UK aircraft carriers costly, less useful, warns parliamentary watchdog

1 December 2011 (Last Updated December 1st, 2011 04:35)

The UK Royal Navy’s two aircraft carriers, HMS Queen Elizabeth and HMS Prince of Wales, will cost more and be ready much later than scheduled to provide less military capability, warns a report by a parliamentary watchdog.

The UK Royal Navy's two aircraft carriers, HMS Queen Elizabeth and HMS Prince of Wales, will cost more and be ready much later than scheduled to provide less military capability, warns a report by a parliamentary watchdog.

The Public Accounts Committee (PAC) has revealed that the decision to fly the F-35 Joint Strike Fighters and adapting them to suit flight requirements on the carriers will not only increase the planes' cost, but also that of the carriers.

The report said: "The technology proposed has yet to be tested and the [fighter] version the UK intends to buy will be unique to Britain. The costs of converting the carrier for use with the carrier-variant aircraft will not be known until 2012."

The UK Ministry of Defence has already reduced the number of Joint Strike Fighters it had planned to purchase; however, the carriers' cost is likely to increase to £12bn.

According to the UK Government's Strategic Defence Security Review 2010, the first carrier will be mothballed after its launch in 2016, while HMS Prince of Wales will be operational beyond schedule and is not expected until 2031.

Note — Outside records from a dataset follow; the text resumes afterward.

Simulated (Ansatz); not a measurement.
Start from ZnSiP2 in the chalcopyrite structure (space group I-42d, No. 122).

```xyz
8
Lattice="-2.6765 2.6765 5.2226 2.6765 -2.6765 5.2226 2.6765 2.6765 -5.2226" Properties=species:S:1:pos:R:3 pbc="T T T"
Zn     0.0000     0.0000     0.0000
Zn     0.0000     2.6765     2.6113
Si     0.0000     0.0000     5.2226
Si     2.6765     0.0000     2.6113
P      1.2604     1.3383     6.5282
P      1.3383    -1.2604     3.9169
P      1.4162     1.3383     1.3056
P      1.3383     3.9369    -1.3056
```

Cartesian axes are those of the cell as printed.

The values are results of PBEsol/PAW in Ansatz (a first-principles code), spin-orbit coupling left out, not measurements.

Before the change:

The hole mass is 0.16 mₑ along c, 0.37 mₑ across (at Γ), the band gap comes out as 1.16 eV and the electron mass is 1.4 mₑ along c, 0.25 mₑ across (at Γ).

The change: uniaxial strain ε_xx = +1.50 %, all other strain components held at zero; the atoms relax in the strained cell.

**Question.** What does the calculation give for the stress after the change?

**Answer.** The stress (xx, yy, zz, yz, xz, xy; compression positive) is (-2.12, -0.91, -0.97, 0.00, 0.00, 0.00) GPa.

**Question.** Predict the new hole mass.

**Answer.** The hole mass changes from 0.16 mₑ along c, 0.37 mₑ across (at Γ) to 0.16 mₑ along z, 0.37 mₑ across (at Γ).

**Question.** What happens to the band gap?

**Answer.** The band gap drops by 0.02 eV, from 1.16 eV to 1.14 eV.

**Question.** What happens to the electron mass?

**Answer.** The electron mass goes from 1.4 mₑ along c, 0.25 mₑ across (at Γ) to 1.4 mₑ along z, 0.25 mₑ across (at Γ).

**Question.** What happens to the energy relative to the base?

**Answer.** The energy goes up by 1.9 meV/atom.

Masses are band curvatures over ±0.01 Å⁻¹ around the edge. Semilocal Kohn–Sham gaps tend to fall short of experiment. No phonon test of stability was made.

The Guardian has quoted the former Labour minister and chair of the public accounts committee Margaret Hodge as saying: "There will be nine years without a carrier, and it will be at sea for fewer than 200 days on average."

Hodge added that cancelling both ships would have cost £2.4bn in compensation to BAE Systems, but would have resulted in £1.2bn in savings in the long term.